The BMW Roundel is now ranked in the top 10 of the world’s most recognized commercial logos and is an iconic symbol in its own right. The original design, in its simplicity and symbolism has stood the test of time.

Through the 1950s there was a more concerted effort to standardize the Roundel. The use of white lettering was now standard and when used on cars and motorcycles it was silver. By the 1960s the serif font was replaced by sans-serif, and this was used on all motorcycles by 1966.

Judy, here is your Bavarian flag, which BMW gets it's roundel colors from;



I now wonder if Judy secretly has a Beemer she doesn't let us see, as she knows we'll want to ride in it.


ʎɐqǝ uo pɹɐoqʎǝʞ ɐ ʎnq ı ǝɯıʇ ʇsɐן ǝɥʇ sı sıɥʇ
Last Edit: 10 months, 1 week ago by LSUFan.

Re: Trivia Questions: increase your knowledge 10 months, 1 week ago #16678

I had always planned for this to be actually a two part trivia question. Now that we know what BMW's logo stands for, let's go to the second one.

Why does Audi have four interlocking rings in their logo?'



ʎɐqǝ uo pɹɐoqʎǝʞ ɐ ʎnq ı ǝɯıʇ ʇsɐן ǝɥʇ sı sıɥʇ
Last Edit: 10 months, 1 week ago by LSUFan.

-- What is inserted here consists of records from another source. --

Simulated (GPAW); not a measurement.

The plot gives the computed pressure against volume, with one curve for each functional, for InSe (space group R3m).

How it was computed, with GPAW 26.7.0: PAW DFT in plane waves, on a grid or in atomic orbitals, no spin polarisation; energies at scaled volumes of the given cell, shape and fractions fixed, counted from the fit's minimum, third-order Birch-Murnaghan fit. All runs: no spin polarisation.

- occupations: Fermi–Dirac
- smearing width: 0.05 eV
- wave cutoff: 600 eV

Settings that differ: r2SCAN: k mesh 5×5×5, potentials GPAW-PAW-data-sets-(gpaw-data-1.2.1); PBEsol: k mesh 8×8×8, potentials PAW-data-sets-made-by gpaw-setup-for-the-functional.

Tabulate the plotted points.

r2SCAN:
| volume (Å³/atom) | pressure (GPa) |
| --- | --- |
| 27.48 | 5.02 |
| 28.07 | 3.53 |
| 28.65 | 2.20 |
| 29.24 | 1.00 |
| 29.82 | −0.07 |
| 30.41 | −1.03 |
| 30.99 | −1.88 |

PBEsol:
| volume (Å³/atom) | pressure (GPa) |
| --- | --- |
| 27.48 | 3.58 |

Re: Trivia Questions: increase your knowledge 10 months, 1 week ago #16679

The Audi badge the 'Four Rings' is the emblem of one of the oldest car manufacturers in Germany. It symbolises the 1932 merger of the four independent motor-vehicle manufacturers: Audi, DKW, Horch and Wanderer. Together with the NSU brand, which joined in 1969, these companies are the roots of the present-day AUDI AG. After the war the Audi name - which is Latin for "Hear!" - disappeared, but was revived in 1965, using the four rings as a logo. Also, the name is sort of a pun on 'hoerch', German for 'hear', name of one of the founders. The company itself is more than a century old.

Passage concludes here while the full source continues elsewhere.